Saturday, October 30, 2004

Mazes and Monsters

I had a pretty big realization last night. It happend while Andy was playing Nintendo, and then became even more clear after watching Tom Hank's fist movie, Mazes and Monsters. There has been a dramatic shift in the way we live now, in a tecno culture, compared with even the days of my childhood... the 1980's.

Andy has every Nintento game ever created, stored on his computer. That itself is amazing. Look how far tecnology has come in the last 20 years, how drastically information storage has changed. Andy was scolling through a slew of titles and picking games at random to play. I was watching. What started to fascinate me was the themes of the games and how diffrent they are from today. One in particular, an airplane game, gives the gamer a birds eye view of the marsian surface. Piloting a space plane you must destroy all the martians who are lobbing glowing orbs at you. I could be wrong, i dont play very many new video games, but todays games aren't making kids excited about space exploration, are they?. The video games i see coming out today are vast virtual arenas that allow one to live a virtual life. in many role playing games you can buy food, tatoos, you even date virtual characters and build up your life stats. Is the dream of American space exploration, and even broader, american ingenuity, dead? In place of space exploration, we Americans have decided to explore ourselves. It seems, reality television and life simulation games almost make american's content sit on the couch and live virtual lives.

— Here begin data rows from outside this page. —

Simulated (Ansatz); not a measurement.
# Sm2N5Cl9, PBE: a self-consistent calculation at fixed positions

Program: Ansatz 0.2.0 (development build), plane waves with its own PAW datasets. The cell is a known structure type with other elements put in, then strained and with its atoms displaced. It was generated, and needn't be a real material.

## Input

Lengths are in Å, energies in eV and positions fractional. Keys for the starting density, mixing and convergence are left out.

After the nintendo I poped in Mazes and Monsters. It examined much of the same themes that i had been pondering in front of Andy's flashing computer monitor, but from the perspective of fearful suburbian parents of the mid 1980's. They feared that if thier children played dungeons and dragons, they would be get caught up in fantasy and loose thier ambition for living in reality. It was one of the hoekier movies i've ever seen but i thought that it was way ahead of its time in predicting a virtual culture. What a cool field to get into--virtual culture.


2 comments:

noe said...

hmmm... how bout the movie vanilla sky where you live in virtual relatiy world in death... people are afriad of really living, but everyone has an intense desire to really experience life... most people are just scared of really doing it... so virtual reality... it's all crap, but we keep feeding the monster... so, uh, how'd you end up reading my goofy blog?

Matt said...

just randomly reading blogs, i came across yours, your sense of humor is refreshing.